The surface temperature in the Mediterranean region is now 1.5 °C above pre-industrial levels, with a corresponding increase in high-temperature extreme events. Droughts have become more frequent and intense, especially in the north Mediterranean. The sea surface has warmed by 0.29–0.44 °C per decade since the early 1980s with stronger trends in the eastern basin. Temperature extremes and heat waves have increased in intensity, number, and length during recent decades, particularly in summer, and are projected to continue increasing.

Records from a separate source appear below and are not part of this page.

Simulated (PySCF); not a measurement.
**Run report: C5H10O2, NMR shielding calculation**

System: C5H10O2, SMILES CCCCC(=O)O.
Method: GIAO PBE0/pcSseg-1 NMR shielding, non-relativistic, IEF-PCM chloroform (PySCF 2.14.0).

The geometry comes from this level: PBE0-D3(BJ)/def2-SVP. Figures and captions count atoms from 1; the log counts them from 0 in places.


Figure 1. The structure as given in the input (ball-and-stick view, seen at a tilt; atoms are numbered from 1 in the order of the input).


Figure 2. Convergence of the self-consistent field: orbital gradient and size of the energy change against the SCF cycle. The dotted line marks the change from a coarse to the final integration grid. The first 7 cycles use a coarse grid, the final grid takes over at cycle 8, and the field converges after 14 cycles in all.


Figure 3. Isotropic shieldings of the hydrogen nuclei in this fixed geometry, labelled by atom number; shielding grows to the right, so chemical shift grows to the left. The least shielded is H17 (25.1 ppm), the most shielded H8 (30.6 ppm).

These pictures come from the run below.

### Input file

During the 21st century, climate change is projected to intensify throughout the region. Air and sea temperature and their extremes (notably heat waves) are likely to continue to increase more than the global average. The projected annual mean warming on land at the end of the century is in the range of 0.9–5.6 °C compared to the last two decades of the 20th century, depending on the emission scenario [1,2,3,4].

Internal climate variability is distinct from climate change, which refers to long-term shifts in the average state of the climate system due to human activities such as burning fossil fuels, deforestation, and other greenhouse gas emissions. While climate change is a global phenomenon, internal variability can have regional impacts that can lead to short-term fluctuations in weather patterns, such as heatwaves, droughts, and floods.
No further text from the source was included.